Photo licences & copyrights: everything you need to know

By Photobox on 27 October 2017

Hands protecting copyright symbol

Every budding photographer knows the importance of individuality. You need to have a style and an aesthetic or creative flair that no one else has. You put countless hours into perfecting your craft and solidifying your style, so what you definitely don’t want is for people to be taking the images you worked so hard on and distributing them without your permission.

Copyright, licences and the legal side of showing your work to the world is something you might not even have considered before, but it’s important that you understand the laws that are in place to protect your art and intellectual property, as well as those of others.

It’s also just as important at the editing stage – if you’re into overlaying stock images or editing in new elements, you can’t just take any old image from Google Images, you need to have permission to reuse it. Confused? Don’t worry, read on to learn all about copyright, reproduction and how to protect your own work.

Who owns the copyright on a photo?


Great idea concept

The moment original content is created, be it a photo, painting, text or piece of music, it is copyrighted to its creator. There is no need to register the piece like you would if you wanted to trademark it – if you created it, it is legally yours and should not be used without your consent.  There is no register of copyrighted works for the UK and no legal need to place large watermarks on your images. Once you make it, it is automatically copyrighted. The most notable exception would be if you were working for a photography company, then your employers will retain copyright of all work you do for them.

If your subject is a landscape or still life, this is fairly straightforward, however, it gets a bit more complicated if another person is in your image, a model for instance. While you still own the copyright, they will retain some rights over its usage. If you want to distribute or sell an image that features a model, you’ll need to get a ‘model release’. Don’t worry, if you work with professional models they will be well-accustomed with this process and it’s easy to complete.

What counts as copyright infringement?

Copyright infrigements

If your image gets used in the following ways without your consent, it’s a copyright infringement:

  • Reproduced
  • Copied in derivative works
  • Distributed
  • Displayed publically
  • Publically performed (in the case of dramatic works and music)

You can legally take action against the guilty party and request that all use of your imagery be withdrawn.

Even if your work was used accidentally, adjusted to appear different, posted with a disclaimer citing you as the owner or immediately removed from use, you can enforce your rights of ownership. In most cases, copyright infringement is settled with the payment of an agreed fee.

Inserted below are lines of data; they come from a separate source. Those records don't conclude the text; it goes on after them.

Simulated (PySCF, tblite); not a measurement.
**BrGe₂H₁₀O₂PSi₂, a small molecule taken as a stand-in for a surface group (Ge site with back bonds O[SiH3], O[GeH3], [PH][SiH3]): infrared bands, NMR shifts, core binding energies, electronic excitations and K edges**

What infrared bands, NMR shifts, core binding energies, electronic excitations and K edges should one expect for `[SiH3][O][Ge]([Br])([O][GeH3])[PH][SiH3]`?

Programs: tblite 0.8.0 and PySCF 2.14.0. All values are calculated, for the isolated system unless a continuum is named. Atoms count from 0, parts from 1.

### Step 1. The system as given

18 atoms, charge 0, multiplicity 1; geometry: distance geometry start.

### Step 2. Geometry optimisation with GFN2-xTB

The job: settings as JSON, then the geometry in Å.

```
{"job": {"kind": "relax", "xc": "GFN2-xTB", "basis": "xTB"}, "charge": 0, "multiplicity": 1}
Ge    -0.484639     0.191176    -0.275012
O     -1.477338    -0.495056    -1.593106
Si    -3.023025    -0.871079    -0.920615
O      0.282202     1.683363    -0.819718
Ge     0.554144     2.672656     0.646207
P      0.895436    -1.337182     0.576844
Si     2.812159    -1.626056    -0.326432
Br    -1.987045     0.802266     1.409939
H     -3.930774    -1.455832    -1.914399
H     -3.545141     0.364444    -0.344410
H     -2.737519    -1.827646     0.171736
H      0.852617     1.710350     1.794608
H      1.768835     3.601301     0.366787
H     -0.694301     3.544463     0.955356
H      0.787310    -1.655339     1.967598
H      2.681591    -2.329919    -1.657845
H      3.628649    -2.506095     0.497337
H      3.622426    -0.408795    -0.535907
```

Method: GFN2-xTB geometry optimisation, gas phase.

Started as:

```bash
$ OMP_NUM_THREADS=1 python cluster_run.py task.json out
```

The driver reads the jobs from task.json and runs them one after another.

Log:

What if I want to sell my copyright?

Perhaps you do want people to be able to use your image for their own use, for commercial imagery or as part of the template of a commercial website for example. In most cases, it’s easy enough for them to ask you for permission directly. In this case, you can give them permission to use your images. You will retain the rights to:

  • Object to your work being adjusted
  • Object to the way it is used e.g. to promote something you believe will damage your own reputation
  • Object to being identified as the creator of the piece

You can choose to waive these rights, known as ‘moral rights’ and should make your choice clear in a written document which also states that you are granting permission for your images to be used. Without written proof of the transaction it will not be possible to legally prove that you a) consented to your images use, and b) have any right to the money you may have received for it. If you have many images, you may want to consider using a collective management organisation to help you keep track of licensing.

Some professionals permit their images to be used for personal use for free but charge for commercial use or for it to be edited before use. Creative Commons is frequently used to let creators easily explain what rights are given and which aren’t.

If you want to remove all rights completely, you can mark your image as part of the public domain, this essentially means anyone can do anything with your image without contacting or paying you for permission.

So get out there and get creating, photography enthusiasts, but make sure you know how to protect your own work and respect the work of others!